The "stimuli" included in the 13 bln euros funds package programme announced by the Romanian Government have so far been "more imaginary than real", because very few projects were launched, Peter Sanfey writes in the "South-eastern Europe: lessons from the global economic crisis" EBRD study.

The programme's effect on the country's economic growth has been negligible, the EBRD analyst writes. Several governments in the region have announced various fiscal programmes that seemed to support the growth, but in reality, these had little impact on the economy. EBRD exemplifies showing the Executive in Bucharest and its plan to stimulate economic activity.

"Take the example of Romania, where the government announced in February 2009 a €13 billion stimulus package to help counteract the worst effects of the crisis. The idea was to earmark most of it (more than €10 billion) for infrastructure projects. So far, the 'stimulus' has been more imaginary than real; few projects have got off the ground and the effect on economic growth has been negligible", the EBRD document shows.

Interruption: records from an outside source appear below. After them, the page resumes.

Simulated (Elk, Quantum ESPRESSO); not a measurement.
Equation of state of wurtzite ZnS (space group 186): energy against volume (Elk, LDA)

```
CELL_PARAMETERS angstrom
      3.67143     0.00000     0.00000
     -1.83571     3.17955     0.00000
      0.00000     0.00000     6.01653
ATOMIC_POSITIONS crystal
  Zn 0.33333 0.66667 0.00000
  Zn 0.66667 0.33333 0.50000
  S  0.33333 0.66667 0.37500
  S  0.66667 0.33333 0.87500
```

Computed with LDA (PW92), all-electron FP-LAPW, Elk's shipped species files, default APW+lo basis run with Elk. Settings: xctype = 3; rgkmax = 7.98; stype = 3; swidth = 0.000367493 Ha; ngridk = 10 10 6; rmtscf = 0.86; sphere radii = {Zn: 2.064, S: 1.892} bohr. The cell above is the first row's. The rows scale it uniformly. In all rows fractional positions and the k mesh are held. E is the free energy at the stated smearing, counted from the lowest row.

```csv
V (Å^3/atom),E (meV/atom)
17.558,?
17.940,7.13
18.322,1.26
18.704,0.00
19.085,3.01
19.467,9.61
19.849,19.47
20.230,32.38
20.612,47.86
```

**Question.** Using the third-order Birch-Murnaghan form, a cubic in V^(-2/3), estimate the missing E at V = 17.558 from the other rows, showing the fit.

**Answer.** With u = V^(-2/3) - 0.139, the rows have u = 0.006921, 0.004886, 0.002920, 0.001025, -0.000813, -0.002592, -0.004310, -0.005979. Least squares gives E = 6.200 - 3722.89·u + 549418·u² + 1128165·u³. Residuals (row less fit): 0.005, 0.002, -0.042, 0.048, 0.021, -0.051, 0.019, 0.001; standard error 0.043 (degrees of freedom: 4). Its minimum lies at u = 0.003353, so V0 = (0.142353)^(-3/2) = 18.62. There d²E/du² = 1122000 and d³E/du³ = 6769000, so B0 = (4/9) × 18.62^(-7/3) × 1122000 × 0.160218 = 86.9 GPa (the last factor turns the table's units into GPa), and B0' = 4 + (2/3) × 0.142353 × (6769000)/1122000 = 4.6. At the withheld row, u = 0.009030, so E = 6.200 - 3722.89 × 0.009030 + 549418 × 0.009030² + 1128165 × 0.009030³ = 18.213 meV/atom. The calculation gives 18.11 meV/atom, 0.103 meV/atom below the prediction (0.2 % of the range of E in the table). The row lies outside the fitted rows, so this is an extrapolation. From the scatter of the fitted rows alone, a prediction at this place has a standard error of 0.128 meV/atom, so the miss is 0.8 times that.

"Other countries have tried tax breaks to stimulate businesses. Serbia launched a package in February 2009 which included investment loans at subsidised rates to businesses, as well as consumer loans for the purchase of Serbian goods. In a similar vein, the FYR Macedonian and Montenegrin governments have tried to reduce the tax burden by selective cuts for businesses and households, while in Bosnia and Herzegovina, a targeted programme for the less well-off involved the exemption of certain essential goods from VAT. All of these measures have brought some relief here and there, but they cannot be said to constitute a coherent anti-crisis approach", the study underlines.